If a Montgomery County resident lives on a one acre lot and wants to cut down 4,000 square feet of forest is he allowed? What if the forest in question contains a specimen tree that is more than three feet in diameter? Could a person on a two-acre lot clear 6,000 square feet?
Those questions may be eerily reminiscent of something from a middle school math text, but the answers are in a much trickier document, the Montgomery County Forest Conservation Law. (For the record, it’s yes, yes, no.)
The law, passed in 1992 and renewed with amendments in 2001, grew out of the Maryland forest conservation act, passed a year earlier. The state law was designed to be administered on a local level and allowed counties to exceed the state minimums in its conservation requirements, which Montgomery County did.
The forest conservation law requires Department of Park and Planning approval to remove 5,000 square feet or more of trees on a lot of 40,000 square feet or more, and requires a Planning Board-approved conservation plan for any property undergoing new development or subdivision, regardless of size.

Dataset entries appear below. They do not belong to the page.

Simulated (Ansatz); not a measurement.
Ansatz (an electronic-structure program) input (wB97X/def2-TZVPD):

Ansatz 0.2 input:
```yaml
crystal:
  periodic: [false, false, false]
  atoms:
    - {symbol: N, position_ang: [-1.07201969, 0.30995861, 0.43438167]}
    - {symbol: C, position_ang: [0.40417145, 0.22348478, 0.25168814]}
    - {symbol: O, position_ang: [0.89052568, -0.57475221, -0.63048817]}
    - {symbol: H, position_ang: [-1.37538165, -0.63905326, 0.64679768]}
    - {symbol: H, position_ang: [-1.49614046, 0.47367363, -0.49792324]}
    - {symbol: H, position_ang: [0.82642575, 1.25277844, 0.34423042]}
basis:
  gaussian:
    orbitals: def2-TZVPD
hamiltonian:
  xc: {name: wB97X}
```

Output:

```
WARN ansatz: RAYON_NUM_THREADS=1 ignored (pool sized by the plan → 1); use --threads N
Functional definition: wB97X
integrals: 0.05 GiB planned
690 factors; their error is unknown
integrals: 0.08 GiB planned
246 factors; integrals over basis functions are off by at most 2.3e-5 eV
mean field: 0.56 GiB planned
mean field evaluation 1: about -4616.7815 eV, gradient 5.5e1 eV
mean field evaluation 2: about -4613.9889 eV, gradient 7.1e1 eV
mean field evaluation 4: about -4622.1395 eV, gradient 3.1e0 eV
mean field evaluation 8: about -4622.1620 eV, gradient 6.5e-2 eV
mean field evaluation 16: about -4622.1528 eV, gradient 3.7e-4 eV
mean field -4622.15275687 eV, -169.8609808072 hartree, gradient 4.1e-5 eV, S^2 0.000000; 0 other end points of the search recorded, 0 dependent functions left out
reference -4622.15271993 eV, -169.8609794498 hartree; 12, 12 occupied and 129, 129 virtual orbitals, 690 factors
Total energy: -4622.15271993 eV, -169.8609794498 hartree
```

The law entered the public consciousness this year after Washington Redskins owner Daniel Snyder violated it by clearing more than an acre of trees on the slope behind his Potomac home in December, 2004.
The Snyder controversy, and others that have followed, have focused conservation groups and citizens on a law that many people don’t know about and fewer understand. Those groups have examined the fairness and effectiveness the law, which was once hailed as a pioneering environmental measure. The biggest question has been “Does it have any teeth?”
Now legislators and county planners are weighing in. On Tuesday, Oct. 18, a task force comprising citizens and officials convened by U.S. Rep Chris Van Hollen (D-8th) largely to examine the Forest Conservation Law met for the third time.
The task force may make recommendations to increase the penalties for forest conservation law violations or to lower the area thresholds that trigger conservation requirements.
A week earlier the County Council held a public hearing on a bill introduced that would repeal the current maximum fine for violating the Law, making way for a significant increase.
County Councilmember Steve Silverman (D-At Large) and five other Councilmembers introduced the legislation Sept. 20.
All five of the testifiers at the public hearing agreed that “fine that is currently on the books is ridiculous,” Silverman said. “I think we’re going to impose some very tough penalties that will be at least 10 times what the current fine is.”
Currently, violators of the law can be served with a civil citation of up to $1,000 and an administrative civil penalty of up to $1 per square foot — $46,000 per acre — of illegally cleared forest. The minimum civil penalty is 30 cents per square foot, or $13,800 per acre.
Critics say that given the cost of real estate in Montgomery County, such penalties amount to the “cost of doing business,” especially when the clearing could significantly increase the value of the property.
“It’s really only people who are pretty wealthy that are able to afford these properties and these people are able to ignore the law as well,” said Meredith Lathbury, general counsel for the Potomac Conservancy, who testified at the Council hearing last week.
Lathbury said the Maryland provisions that allow counties to exceed the stringency of state laws are unusual. Neighbors like Virginia don’t allow that.
“Montgomery County should take advantage of that fact and really take a stand on this issue,” Lathbury said. “They might want to look at potential criminal penalties as a result, as a opposed to just financial. … The county needs to put their foot down and say, ‘This is the law and you can’t buy your way out of it.’”
Other groups’ proposals have varied, although few call for anything less than tripling the current penalty.
Park and Planning is developing its own set of recommended changes.
“We do think they should be higher. The dollar is an old amount. It costs more to buy forest, it costs more to plant forest these days,” said Cathy Conlon, Park and Planning’s forest conservation administrator until last year, and one of the architects of the Montgomery County law. “The administrative civil penalty probably needs to be two, three times as much as the dollar per square foot.”
That increase should serve as the baseline, Conlon said.
But there is the larger question of deterrence.
Is there a fine structure severe enough to make even reprobate landowners think twice?
Conlon suggested that some county forest, including forest on public lands, should be considered sacred and be linked to much harsher penalties as a deterrent to ever disturbing it.
Others suggested that a policy of deterrence should apply across the board.
The penalties “must very clearly be the ‘No Trespassing’ sign that warns potential offenders of just what it will cost them,” West Montgomery County Citizens Association President Ginny Barnes said in testimony to the Council. “The goal here is not ultimately to punish violators but to prevent them.”
Silverman said that however potent the increase in the forest conservation law penalties, the penalty is only one aspect of an important law that’s in need of an overhaul.
“I think this is going to be the first step in making changes to the forest conservation law, not the last step,” he said.